Advocates Raise their Voices in Support of Survivors during Advocacy Day
June 17, 2014
June 17, 2014 – Be a voice. This powerful phrase set the tone for this year’s Advocacy Day Conference, a two-day event held in in Washington, DC by the National Network to End Domestic Violence (NNEDV) earlier this month. Nearly 100 domestic violence advocates from across the country ventured to Capitol Hill to lobby for key legislative measures that will strengthen laws that protect survivors and support and sustain vital domestic violence services.
As reported in NNEDV’s recently released 2013 Domestic Violence Counts census, on just one day over 66,500 domestic violence victims received services from a local program. However, nearly 10,000 requests went unmet, in part due to a lack of federal, state, and local government funding which has led to decreased staffing and resources at domestic violence programs.
“It is unacceptable that even one survivor is turned away from services because programs lack the resources they need,” said Kim Gandy, NNEDV President and CEO.
With these financial hardships in mind, NNEDV’s legislative priorities this year included funding for programs such as the Violence Against Women Act (VAWA), the Family Violence Prevention and Services Act (FVPSA), and the Victims of Crime Act (VOCA). Each of these legislative measures plays a vital role in ending domestic violence, and it is largely domestic violence coalitions, advocates, and allies that help push these measures forward. “Coalitions are the unsung heroes of this work,” declared Lynn Rosenthal, White House advisor on violence against women during Advocacy Day this year.

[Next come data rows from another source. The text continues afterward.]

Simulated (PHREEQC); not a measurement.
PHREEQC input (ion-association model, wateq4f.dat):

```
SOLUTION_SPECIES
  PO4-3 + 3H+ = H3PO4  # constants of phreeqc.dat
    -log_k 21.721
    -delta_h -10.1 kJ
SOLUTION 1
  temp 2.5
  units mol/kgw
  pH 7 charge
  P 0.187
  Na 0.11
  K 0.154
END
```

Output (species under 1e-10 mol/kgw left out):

Advocates also called on Congress to address the all-too-common reality of domestic violence homicides. Legislation that holds perpetrators accountable and reduces their access to deadly weapons will help to keep survivors safer.
Additionally, advocates urged Congress to pass comprehensive immigration reform, which is vital in ensuring safety and security for so many women, as seventy-five percent of undocumented immigrants are women and children. “Due to ineffective immigration reforms, these women are being pushed into the shadows,” said Rosie Hidalgo, Public Policy Director at Casa de Esperanza. Reforms such as the bipartisan S.744 bill have passed the Senate, but are waiting for approval by the House.
The morning advocates prepared to go to Capitol Hill, they were inspired by NNEDV Voice for Survivors honoree Teri Jendusa Nicolai who said, “By some miracle, I survived a brutal attack by my ex-husband who left me for dead. I know that I now must use my voice for other survivors. In fact, we are all voices for survivors.”